In the Woods
Penguin Press, Trade Paperback 2008
“True!–nervous–very, very dreadfully nervous I had been and am; but why will you say that I am mad?”
“The Tell-tale Heart,” Edgar Allen Poe
“What I am telling you, before you begin my story, is this—two things: I crave truth. And I lie.”
In the Woods, Tana French
Has this ever happened to you? You read a review of a book somewhere. It’s glowing. In fact, there are many glowing reviews. Maybe the book even won an award. You run down to your local bookstore, buy a copy, and start reading, but something is subtly wrong. Did you get a book with a similar title, or similar author’s name, that isn’t the book you read about? Did you pick up an alternate-universe copy by mistake? What happened?

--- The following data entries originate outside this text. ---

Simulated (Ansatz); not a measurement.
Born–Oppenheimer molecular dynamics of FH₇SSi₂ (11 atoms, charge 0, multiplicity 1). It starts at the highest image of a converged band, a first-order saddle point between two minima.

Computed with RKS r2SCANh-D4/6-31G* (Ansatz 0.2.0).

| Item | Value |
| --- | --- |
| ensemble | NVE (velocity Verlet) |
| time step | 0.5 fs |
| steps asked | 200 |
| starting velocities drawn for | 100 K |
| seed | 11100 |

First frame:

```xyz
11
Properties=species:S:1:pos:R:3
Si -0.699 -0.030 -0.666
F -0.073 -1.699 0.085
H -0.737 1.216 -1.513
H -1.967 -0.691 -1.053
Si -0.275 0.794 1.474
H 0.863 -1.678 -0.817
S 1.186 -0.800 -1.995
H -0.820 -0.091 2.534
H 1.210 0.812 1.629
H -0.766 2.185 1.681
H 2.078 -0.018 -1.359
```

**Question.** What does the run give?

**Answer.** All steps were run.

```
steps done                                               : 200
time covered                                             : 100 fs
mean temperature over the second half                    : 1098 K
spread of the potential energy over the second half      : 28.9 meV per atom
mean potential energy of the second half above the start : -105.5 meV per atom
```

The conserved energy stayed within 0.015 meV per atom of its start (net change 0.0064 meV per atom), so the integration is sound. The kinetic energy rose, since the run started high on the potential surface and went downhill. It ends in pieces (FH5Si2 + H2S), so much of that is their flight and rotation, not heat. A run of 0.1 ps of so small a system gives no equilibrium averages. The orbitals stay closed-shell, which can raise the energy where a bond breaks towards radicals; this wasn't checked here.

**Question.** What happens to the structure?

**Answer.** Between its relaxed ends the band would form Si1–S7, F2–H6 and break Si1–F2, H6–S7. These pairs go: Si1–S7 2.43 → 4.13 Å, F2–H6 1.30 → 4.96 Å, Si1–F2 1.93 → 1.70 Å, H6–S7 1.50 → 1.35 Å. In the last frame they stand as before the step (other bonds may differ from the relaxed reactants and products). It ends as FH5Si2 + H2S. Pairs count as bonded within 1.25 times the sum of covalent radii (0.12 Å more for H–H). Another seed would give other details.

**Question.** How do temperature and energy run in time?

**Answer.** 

Don’t get me wrong. There is a lot to like about In the Woods, a lot. I’m even going to say I recommend it. Still. . .I can’t quite believe that it’s the book that got those reviews.
The first thing to like is French’s prose, so rich and textured that in spots it rises off the page as if embossed. The next thing to like is the homage to Dennis Lehane’s Mystic River.
The thing to love, the thing that is magic, is the partnership of the two homicide detectives, Cassie Maddox and Rob Ryan. The way they function as a team, whether it’s interrogating a suspect or manipulating their boss, is sheer beauty, at least in the first two-thirds of the story.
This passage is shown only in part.